A few weeks ago I received a familiar email – someone was interested in writing a guest post on our blog. They said they loved reading our blog, and included hyperlinks to previous writing samples. Pressed for time, I wrote back without checking their writing first:

“Thanks for reaching out. If you would like to write for our blog, please propose 2-3 relevant article topics you would be prepared to write. If they sound like a good fit, I will select one.”

I didn’t give it a second thought. In fact, I forgot about it. So I was surprised to receive their reply, two weeks later, obediently proposing these three topics:

“Hi Muriel!

I apologize for the late reply! Would you be interested in an article about:

– How to Layer Rugs

– 6 Gorgeous Mid-Century Modern Living Rooms

– Inspiration: Decorating with Air Plants

If you have any alternate topic ideas we would be happy to write about that instead.  We are excited for the opportunity to possibly be featured on your website!”

Considering we cover user-generated content, marketing and social media, I thought this was pretty hilarious. Less hilarious was when the emailer pinged me three days later to make sure I had seen his suggested topics, and wanting to know if I could publish them.

My reply was brief – “Sorry, I don’t think this is a good fit.”

A waste of my time, and his.

Why Guest Blog?

Guest blogging has become an important piece of the content marketing arsenal. Writing a guest blog is a great way to expand your reach – to get fresh eyes on your content, to communicate with a new audience. It allows companies that don’t have a large readership on a blog of their own, to reach a large audience anyway. And for writers looking to build their portfolios, nailing your guest blog pitch is critical.

I’ve served as the editor for two different blogs in the past two years – both in very different spaces from each other – one about urban planning and sustainability, and the other about marketing and tech. But the guest blog pitches I received at each are surprisingly similar – and what makes a pitch effective doesn’t change from blog to blog.

Frankly, I’ve become less and less inclined to work with guest bloggers. Free, high quality writing is tantalizing, but working with new writers (who sometimes aren’t really writers) is like rolling the dice. Sometimes you get fantastic contributors, but it’s often more work than it’s worth. But once in a while I get a really good pitch that I can’t turn down. It’s all about how you write your email, and its not that hard to do well. 

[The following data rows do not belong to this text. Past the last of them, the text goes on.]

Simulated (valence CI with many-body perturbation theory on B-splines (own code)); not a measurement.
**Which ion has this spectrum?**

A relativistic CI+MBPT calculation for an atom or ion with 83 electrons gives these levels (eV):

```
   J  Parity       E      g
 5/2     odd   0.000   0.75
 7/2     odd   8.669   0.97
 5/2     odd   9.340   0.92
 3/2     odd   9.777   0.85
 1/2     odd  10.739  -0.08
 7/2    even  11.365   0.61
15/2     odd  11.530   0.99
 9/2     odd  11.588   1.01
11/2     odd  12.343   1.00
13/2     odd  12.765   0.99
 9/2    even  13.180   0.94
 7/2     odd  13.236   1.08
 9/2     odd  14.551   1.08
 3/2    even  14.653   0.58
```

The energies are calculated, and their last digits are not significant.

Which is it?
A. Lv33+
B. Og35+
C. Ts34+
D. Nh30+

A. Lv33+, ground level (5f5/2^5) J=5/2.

1. Propose specific topics

This one is the most common mistake. Much like a job interview, it may be tempting to say, “I’ll do anything! What do you need? I can do whatever you want, just tell me!” But in both interviews and guest blog pitches, this is a mistake. One of the hardest parts about consistently creating content is figuring out which topics to write. Why would I assign one of my topics to a stranger?

Suggesting topics makes the editor’s job a lot easier – they can more quickly evaluate if it is a good fit, and that makes them much more likely to accept a proposed submission.

It also shows that you know what the blog is about. Proposing How to Layer Rugs to a marketing blog will obviously not get you anywhere. Your proposed topics should fit with the blog’s content, which brings us to #2…

2. Read the blog. Really, actually read the blog. At least a little.

I can usually tell when someone pitches me whether they know what our blog is about or not. Don’t tell me what you know about and ask me to fit it in to our topics – show me how your expertise fits in with what we’re writing about! You can only do that if you’ve read the blog you’re trying to write for. Make note of their topics and writing style, so that if your pitch is accepted, you already know how to go about writing the piece.

 3. Your most important writing sample is your email

When I’m evaluating a potential guest blogger, I don’t want to read a college essay. I just want to know that they can write. 1-3 links to previously published content is a great way to assure the editor that you know what you’re doing. Attached writing samples are less valuable than published links, but will do in a pinch.

In reality, the most important writing sample is the one I’m guaranteed to read- your email. Keep it simple and crisp and proofread it before you send. If the language in your email is awkward, convoluted, or incorrect, I probably won’t check out your other writing samples.

4. Show your expertise

If you don’t have published writing samples, then give the editor some other reason to publish you. What do you know about? What are your credentials? If you’ve got ‘em, flaunt ‘em.

5. Writing a post in advance is ok – just don’t publish it elsewhere.

If you’re looking to propose a pre-written piece, make sure it fits with the tone and length of the blog as well as topic. Don’t publish your piece elsewhere, and make sure the blog knows you are offering them original, unpublished content. Some blogs will publish content that has already been published elsewhere, but you will greatly increase your chances of acceptance if you don’t publish it yourself.

Finally, remember that every piece of advice you’ve ever heard about a cover letter or job application applies in your guest blogging proposal – do your research, and write to a specific person whenever possible. “Dear Blog Manager” will not get you nearly as far.